Tuesday, March 25, 2025 at 7:00 PM until 8:00 PMEastern Daylight Time UTC -04:00

New research finds we’ve just finished the first year of temperatures beyond 1.5°C warming, and that without radical change, it was the first of many. But instead of taking urgent action, we’re denying climate change exists, or saying it’s too hard to fix, or in some cases, investing in ways to make the damage less—at least for the investors—instead of addressing the problem. But if climate change spirals out of control, is adaptation really possible? And what does adaptation really mean? Hardening assets or shifting to life in an unprecedented new climate reality? What will that reality do to communities? To vulnerable peoples? To entire cultures?

This talk will explore the potential of peoples to make it through the coming polycrisis, with their humanity intact, and steps that might make that pathway more probable. It will explore Erik’s work on cultural change, as well as his efforts to cultivate a philosophy that reconnects people with the living Earth they’re part of and utterly dependent on.

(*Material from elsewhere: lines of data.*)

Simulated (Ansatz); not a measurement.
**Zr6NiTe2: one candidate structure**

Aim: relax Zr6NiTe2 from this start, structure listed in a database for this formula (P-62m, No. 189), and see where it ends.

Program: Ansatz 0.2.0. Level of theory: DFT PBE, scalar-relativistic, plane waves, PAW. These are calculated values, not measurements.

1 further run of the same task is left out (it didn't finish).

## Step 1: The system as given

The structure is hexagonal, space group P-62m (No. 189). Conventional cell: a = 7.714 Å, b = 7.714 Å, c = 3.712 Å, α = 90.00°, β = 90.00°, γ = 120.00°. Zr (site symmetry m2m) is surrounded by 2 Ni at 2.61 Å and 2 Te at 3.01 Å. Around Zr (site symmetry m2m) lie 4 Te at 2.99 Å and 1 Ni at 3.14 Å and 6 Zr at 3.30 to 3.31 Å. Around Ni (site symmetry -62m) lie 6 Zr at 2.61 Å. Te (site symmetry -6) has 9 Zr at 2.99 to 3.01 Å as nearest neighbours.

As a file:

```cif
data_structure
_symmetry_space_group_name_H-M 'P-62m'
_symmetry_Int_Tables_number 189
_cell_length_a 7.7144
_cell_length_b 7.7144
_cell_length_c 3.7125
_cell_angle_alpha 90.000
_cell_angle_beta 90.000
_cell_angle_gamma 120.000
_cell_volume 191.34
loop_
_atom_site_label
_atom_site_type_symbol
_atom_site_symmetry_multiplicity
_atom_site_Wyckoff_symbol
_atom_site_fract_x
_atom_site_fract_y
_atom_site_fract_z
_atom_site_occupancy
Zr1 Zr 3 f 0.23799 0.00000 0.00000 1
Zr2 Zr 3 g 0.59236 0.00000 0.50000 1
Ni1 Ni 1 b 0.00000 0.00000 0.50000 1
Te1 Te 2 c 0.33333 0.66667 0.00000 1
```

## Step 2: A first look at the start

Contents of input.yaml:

Could this type of philosophical reorientation be key for surviving as the consumer-industrialist systems falter and fail? And perhaps even for creating new civilizations where humans and non-humans are once again living in a mutual, respectful relationship. Where humans use their creative energy and technologies to heal Earth rather than undermine it, and to celebrate Gaia, through music, arts, even architecture--growing living buildings over decades rather than building them from materials extracted from deep within the Earth. Join us to find out.


Erik Assadourian is a sustainability researcher, an ecophilosopher, and director of the Gaian Way, an eco-spiritual philosophy, an organization, and a community. From 2001 to 2017, he served as a Senior Fellow at the Worldwatch Institute where he studied cultural change, sustainability education, consumerism, degrowth, ecological ethics, corporate responsibility, religion, and sustainable communities. During that time, he authored and directed several of the institute’s State of the World reports, exploring the impacts of consumerism on communities, culture, and the environment. Erik’s writing has been on our reading list since 2010. Erik also served as an adjunct professor with Goucher College’s Environmental Studies masters program from 2015 to 2020.